Volume 93, No.1, January-February 2007

Duke Magazine-Helicopter Parents by Bridget Booher

University administrators increasingly find themselves in the position of interacting with over-involved parents about a range of issues their children are facing—from roommate problems to academic disappointments and health concerns.

Illustration by Steve Brodner
Illustration by Steve Brodner

In the fall of 1972, Jeff Howard and his father drove the family's blue Chevrolet Impala to the Minneapolis airport where the younger Howard boarded a plane bound for the Raleigh-Durham Airport. Upon landing, he caught a ride to Durham with Steve Evans, one of his freshman roommates, and moved into a first-floor triple in Kilgo Quad. Four years later, Howard's parents set foot on the Duke campus for the first time—for Jeff's graduation.

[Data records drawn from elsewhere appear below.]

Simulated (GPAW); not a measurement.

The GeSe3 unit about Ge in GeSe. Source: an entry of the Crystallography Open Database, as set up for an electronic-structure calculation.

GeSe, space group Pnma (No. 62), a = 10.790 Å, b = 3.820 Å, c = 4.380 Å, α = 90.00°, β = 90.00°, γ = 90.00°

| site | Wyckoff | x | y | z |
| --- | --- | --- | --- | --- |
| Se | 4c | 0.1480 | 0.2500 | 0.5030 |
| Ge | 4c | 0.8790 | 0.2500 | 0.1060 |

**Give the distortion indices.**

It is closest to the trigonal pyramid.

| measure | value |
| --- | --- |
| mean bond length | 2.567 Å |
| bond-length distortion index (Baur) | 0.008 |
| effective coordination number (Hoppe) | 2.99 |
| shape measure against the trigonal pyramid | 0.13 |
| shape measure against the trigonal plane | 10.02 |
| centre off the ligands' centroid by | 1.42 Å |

"I called home every Sunday afternoon and occasionally sent a letter, but that was the extent of my communication with my family," says Howard, an investment counselor who lives in Winston-Salem. "And that was the norm." Now the father of a Duke sophomore, Cameron Howard '09, and a recent alumna, Sally Howard '06, Howard is well aware that times have changed. He and his wife, Carson Dowd Howard '76, who are active on a number of university committees, visit the Duke campus frequently. During a break between sessions of an alumni-leadership conference this fall, Howard is interrupted by the ringing of his cell phone. It's Cameron, calling to see what the dinner plans are for later that evening.

"We almost joke about it now," he says, hanging up after confirming a meeting time and place. "It seems that we are here almost every weekend."

Geographical proximity has afforded the Howards the kind of convenient access to campus, and to their daughters' evolving undergraduate experiences, that most parents only dream of. Even with regular campus visits, though, the Howards communicate with one another electronically four or five times a week, and sometimes more often. Although most families can't hop in the car for a day trip to Duke, the increase in frequency of communication between parents and their college-age children, made easier by cell phones and computers, is not unusual—in fact, it appears to be a hallmark of this generation of parents.

A recent survey by the College Parents of America found that 74 percent of parents spoke with their children two to three times a week, and a third did so at least once a day; 90 percent used cell phones to communicate, and 58 percent used e-mail. Students chatting away on cell phones between classes are just as likely to be seeking course-selection advice from mom or relationship advice from dad as planning the evening's activities with friends.

While students of earlier generations may have reveled in their independence, current students—through the wonders of communications technology and sociocultural factors specific to their generation—are constantly in touch with their parents. Today's young adults, dubbed Millennials by authors Neil Howe and William Strauss in their seminal book Millennials Rising: The Next Great Generation, have grown up mastering rapidly changing technology and constant multitasking. For them, a world without cell phones or Internet access is unimaginable. With family and friends only a few buttons or keystrokes away, telephoning or e-mailing—if only to discuss something as mundane as the weather—is such an ingrained habit, it's almost second nature.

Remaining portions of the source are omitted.